Washington: According to a new study, it takes only four years for a newly discovered star to take a complete round around the black hole at the centre of our galaxy. In the vicinity of the black hole at the centre of our galaxy is a densely packed cluster of stars. This cluster, called the S cluster, is home to well over a hundred stars that differ in their brightness and mass. S stars move particularly fast.
`One prominent member, S2, behaves like a large person sitting in front of you in a movie theatre: it blocks your view of what`s important,` said Dr Florian Peissker, lead author of the new study.
`The view into the centre of our galaxy is therefore often obscured by S2. However, in brief moments we can observe the surroundings of the central black hole.`
By means of continuously refining methods of analysis, together with observations covering almost twenty years, the scientist now identified without a doubt a star that travels around the central supermassive black hole in just four years. A total of five telescopes observed the star, with four of these five being combined into one large telescope to allow even more accurate and detailed observations.
`For a star to be in a stable orbit so close and fast in the vicinity of a supermassive black hole was completely unexpected and marks the limit that can be observed with traditional telescopes,` said Peissker.

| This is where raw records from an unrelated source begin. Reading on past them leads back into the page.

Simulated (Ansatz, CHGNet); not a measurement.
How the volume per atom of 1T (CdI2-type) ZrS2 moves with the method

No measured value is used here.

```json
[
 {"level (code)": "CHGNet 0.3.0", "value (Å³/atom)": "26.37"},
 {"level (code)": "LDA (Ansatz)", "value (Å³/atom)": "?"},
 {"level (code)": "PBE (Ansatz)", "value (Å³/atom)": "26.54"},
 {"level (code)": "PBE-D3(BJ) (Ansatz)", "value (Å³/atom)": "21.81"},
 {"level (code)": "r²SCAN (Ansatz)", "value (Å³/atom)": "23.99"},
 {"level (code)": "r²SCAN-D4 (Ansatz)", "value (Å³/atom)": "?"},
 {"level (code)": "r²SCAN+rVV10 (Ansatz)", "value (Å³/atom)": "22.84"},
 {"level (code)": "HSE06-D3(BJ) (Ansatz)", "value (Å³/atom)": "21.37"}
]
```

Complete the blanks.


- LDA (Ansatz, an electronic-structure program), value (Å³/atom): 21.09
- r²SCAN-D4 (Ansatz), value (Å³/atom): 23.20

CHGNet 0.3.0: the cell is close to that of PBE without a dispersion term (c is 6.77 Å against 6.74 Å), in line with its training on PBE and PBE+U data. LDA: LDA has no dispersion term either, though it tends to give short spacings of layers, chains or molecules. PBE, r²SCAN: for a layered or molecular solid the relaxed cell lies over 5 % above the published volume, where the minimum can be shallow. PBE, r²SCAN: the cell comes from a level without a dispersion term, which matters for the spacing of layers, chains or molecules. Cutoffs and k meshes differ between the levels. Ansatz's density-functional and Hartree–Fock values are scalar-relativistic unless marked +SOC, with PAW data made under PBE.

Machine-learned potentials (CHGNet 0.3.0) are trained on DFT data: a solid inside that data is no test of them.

Moreover, the discovery sheds new light on the origin and evolution of the orbit of fast-moving stars in the heart of the Milky Way.
`The short-period, compact orbit of S4716 is quite puzzling,` Michael Zajacek, an astrophysicist at Masaryk University in Brno who was involved in the study, said.
`Stars cannot form so easily near the black hole. S4716 had to move inwards, for example by approaching other stars and objects in the S cluster, which caused its orbit to shrink significantly,` he added.